Cameron’s denunciation of the Algerian In Amenas gas plant terrorist attack as a “large and existential threat…which is global and will require a global response that will last decades” totally misunderstands, or totally misportrays, what has happened. It is not an existential threat, though the 3,000-strong jihadist group in Syria and Islamic militancy in Yemen remain serious local concerns.

Al-Qaeda has been greatly weakened since 9/11, less because of counter-terrorist activity (though that has certainly taken its toll of the wider leadership) than because of declining support among local communities over violence on their streets and enforcement of extremist Islamist mores.

Nor is a ‘global response that will last decades’ – another war on terror ’a la George Bush? – a rational or sensible interpretation of this attack. This bloodbath, awful though it is, is part of a much more nuanced landscape and needs a much more thoughtful strategy to deal with it.

Firstly, crudely passing off the attackers as al-Qaeda is misconceived – it’s rather a chaotic patchwork of rival factions only loosely connected to AQIM (Al-Qaeda in the Islamic Maghreb) and enhancing the rivalry between themselves through their murderous assaults.

Second, it is significant that this attack occurred in Algeria which endured a vicious civil war for 20 years which left over 150,000 dead after the army in 1992, with Western support, cancelled the second round of national elections which the Islamic FLN was set to win. Though the militants were in the end defeated by 2007, the presence of major Western business interests in the country remains a target with deep historical roots.

Third, the French intervention in neighbouring Mali – ostensibly to stem the development of a second Somalia – may well have influenced both the timing and the location of the In Amenas attack. But that points to another deeper implication of this incident – the failure of the West to forestall the looting of Libya’s armoury by Gadaffi’s Tuareg mercenaries after the fall of the regime. That triggered conflicts similar to the looting of arms after the Albanian meltdown in 1997. That then required strengthening the security of neighbouring countries, but again the failure to do so (this time because of the distraction of the US and French presidential elections) left an ill-equipped Malian army no match for much better equipped and more strongly motivated Tuareg gangs.

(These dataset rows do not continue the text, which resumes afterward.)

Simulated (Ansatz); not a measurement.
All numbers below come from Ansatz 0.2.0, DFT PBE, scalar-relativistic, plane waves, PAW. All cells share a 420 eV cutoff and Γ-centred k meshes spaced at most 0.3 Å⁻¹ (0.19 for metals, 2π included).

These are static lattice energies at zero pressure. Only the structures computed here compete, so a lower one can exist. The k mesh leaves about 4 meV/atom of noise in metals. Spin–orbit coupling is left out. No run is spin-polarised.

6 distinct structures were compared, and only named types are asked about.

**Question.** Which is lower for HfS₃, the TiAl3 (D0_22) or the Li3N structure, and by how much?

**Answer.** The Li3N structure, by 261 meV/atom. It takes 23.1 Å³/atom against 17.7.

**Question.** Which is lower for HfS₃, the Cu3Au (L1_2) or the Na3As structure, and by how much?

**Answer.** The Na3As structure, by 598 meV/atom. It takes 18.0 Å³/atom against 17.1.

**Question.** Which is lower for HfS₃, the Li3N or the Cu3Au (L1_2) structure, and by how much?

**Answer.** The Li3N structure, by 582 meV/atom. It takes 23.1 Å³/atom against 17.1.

The real lessons of this bloody attack are three-fold. Counter-insurgency strategies need to be much more aligned to local conditions and meeting the needs of local communities rather than dismissed with calls for a new war on terror. Islamic militancy will only finally end with a Western withdrawal from defending its oil interests in the Middle East and northern Africa. And meanwhile much more Western attention and money must be expended on helping to build effective states in Africa.

One Comment

  1. David Ellis says:

    The Cameroons are massively over egging this particular custard. A few skint Gadaffi mercenaries kicked out of Libya, heavily armed but skint looking for some ransom money are hardly an existential crisis. The BBC are buying into this in a big way but it’s all about trying to push the EU question off the front pages and the coming collapse of the Tory party.